Dreamscape/Escape

February 22 – February 25
80WSE Gallery
Curator: Lillian Beeson
Artists: Chaewon Lim & Regina Escobedo Guerra

Metropolitan spaces like New York are centers of cultural, social, and economic prowess and growth. Such cities allow people to explore some of the greatest aspects of modern life. But among all the hustle and bustle, the millions of individual people, and the plethora of possibilities for what to do and who to be, city life can become oppressively overwhelming. There are a multitude of ways to handle the strain of urban living, and disparate coping methods are utilized in different ways, as evidenced by Regina Escobedo and Chaewon Lim in Dreamscape/Escape. High population density is an inevitable part of existing within a big city. In such environments, you are constantly surrounded by people, which creates two seemingly contradictory dilemmas: voicelessness–the sense that you are one small insignificant mass among all the other bodies–and loneliness–a feeling of isolation heightened by vast quantities of individuals who constantly surround you but with whom you have no personal connection. Escobedo’s artistic practice confronts these issues by asserting her individuality within her unique, painted depictions of New York, viewing each of her works as a self-portrait that resembles a journal entry. Her 2021 mixed media piece, “MY Times Square,’’ gives the viewer access to Escobedo’s mind, showing a fraction of the city through her perspective and providing a whimsical, dream-like escape from reality.
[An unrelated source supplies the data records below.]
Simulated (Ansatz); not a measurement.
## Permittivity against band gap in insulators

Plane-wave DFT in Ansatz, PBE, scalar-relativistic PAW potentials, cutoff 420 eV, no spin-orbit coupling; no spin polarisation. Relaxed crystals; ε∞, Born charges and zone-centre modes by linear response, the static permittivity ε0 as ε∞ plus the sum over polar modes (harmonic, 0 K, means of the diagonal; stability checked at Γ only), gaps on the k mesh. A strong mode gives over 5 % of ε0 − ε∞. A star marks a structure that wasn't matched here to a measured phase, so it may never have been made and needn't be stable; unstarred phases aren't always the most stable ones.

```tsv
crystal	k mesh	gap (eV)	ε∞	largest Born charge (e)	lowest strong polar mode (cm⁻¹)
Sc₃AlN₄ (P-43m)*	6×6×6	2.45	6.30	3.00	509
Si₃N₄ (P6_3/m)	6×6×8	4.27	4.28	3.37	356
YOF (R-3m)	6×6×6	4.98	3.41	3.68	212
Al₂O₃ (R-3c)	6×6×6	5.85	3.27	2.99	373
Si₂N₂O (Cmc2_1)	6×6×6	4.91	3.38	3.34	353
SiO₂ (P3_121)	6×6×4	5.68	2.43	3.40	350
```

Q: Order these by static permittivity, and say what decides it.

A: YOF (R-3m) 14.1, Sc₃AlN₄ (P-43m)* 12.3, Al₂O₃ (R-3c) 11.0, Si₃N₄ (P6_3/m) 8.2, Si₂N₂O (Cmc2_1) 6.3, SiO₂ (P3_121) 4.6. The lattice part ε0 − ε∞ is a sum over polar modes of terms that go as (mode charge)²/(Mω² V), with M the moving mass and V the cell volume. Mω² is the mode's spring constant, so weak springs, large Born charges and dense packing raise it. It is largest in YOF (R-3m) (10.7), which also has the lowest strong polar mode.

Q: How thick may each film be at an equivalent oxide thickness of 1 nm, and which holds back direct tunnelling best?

Inspired by the serenity of nature, Lim’s works provide a peaceful escape from the overwhelming, bustling city. She focuses on meditation in her sculptures as a means of creating this calming atmosphere. Mindfulness is an active part of her practice, from the art-making process to the interaction between art and audience. Lim practices mindfulness by experimenting with a combination of traditional and nontraditional materials, such as Korean Hanji paper and baking ingredients. She also utilizes minimal, solid colors to reduce the human-made quality of her works. Her sculptures instill tranquility in the viewer, but, when considered within the context of their display in a metropolis, they also connect nature to the anxieties of city life. The focus on nature in Lim’s works and their relationship to New York City evokes environmental-related issues present in large cities such as rapid urbanization and living in a fabricated environment. Lim’s minimalist works provide a means of escaping those concerns by returning the viewer to the calm of a natural environment and by encouraging internal reflection.

While Lim’s works are more compositionally simplistic, focus on nature, and provide the viewer with a sense of calm, Escobedo’s works are more compositionally elaborate, primarily focus on city life, and endow the viewer with a sense of surrealist wonder. Despite these differences, their artistic practices have a common ground: they both employ art to cope with city life. Dreamscape/Escape puts works by Escobedo and Lim in conversation, raising questions about how living in one city can create a similar need for escapism, and how that necessity can be mediated through entirely different practices.